The priority inversion problem does not occur if p2 waits on the mutex as well. In that case, p1 runs until finished, then unlocks the mutex, and the scheduler can schedule p3 next.
Assume p2 is NOT waiting. Instead, it does something completely different, which takes a lot of CPU cycles. While p2 is running, p1 will get little or no CPU resources. So p1 will never (or after a long time) finish and unlock the mutex. When p2 is finally finished, and doesn't use the CPU anymore, p1 will get CPU time again, finish, and unlock the mutex. Now p3 can continue.
In that scenario, p3 had to wait until p2 was finished, even though the priority of p3 was higher than that of p2.

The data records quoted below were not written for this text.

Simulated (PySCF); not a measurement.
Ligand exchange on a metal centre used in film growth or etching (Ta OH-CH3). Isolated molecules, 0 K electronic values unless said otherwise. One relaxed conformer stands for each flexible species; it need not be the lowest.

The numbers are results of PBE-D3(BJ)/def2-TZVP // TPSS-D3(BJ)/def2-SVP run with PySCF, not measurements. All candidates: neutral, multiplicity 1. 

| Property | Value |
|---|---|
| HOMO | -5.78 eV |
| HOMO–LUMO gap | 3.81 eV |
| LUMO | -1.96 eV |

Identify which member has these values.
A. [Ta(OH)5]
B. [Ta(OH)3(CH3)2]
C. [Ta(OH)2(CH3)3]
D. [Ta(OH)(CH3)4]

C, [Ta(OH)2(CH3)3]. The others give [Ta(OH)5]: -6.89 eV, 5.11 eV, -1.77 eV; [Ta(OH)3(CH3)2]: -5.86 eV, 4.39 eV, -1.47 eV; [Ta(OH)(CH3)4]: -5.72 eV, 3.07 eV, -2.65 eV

The priority inversion problem is not a problem when all threads are competing for the same resource. It's a problem when there are different resources involved (in my example, the mutex and CPU time), a low priority thread has blocked one resource, a high priority thread is waiting for that resource, but the low priority thread can't free its resource because a medium priority thread prevents the low prio thread from running.
What priority inheritance does is: While p3 is waiting for the mutex, p1 will "inherit" p3's priority. So p1 will get the CPU instead of p2, which means it can finish its task and release the mutex as fast as possible. Once p1 has released the mutex, it will return to its own priority, and the scheduler will allow p3 to run (because p1 is finished and p2's priority is lower than p3's).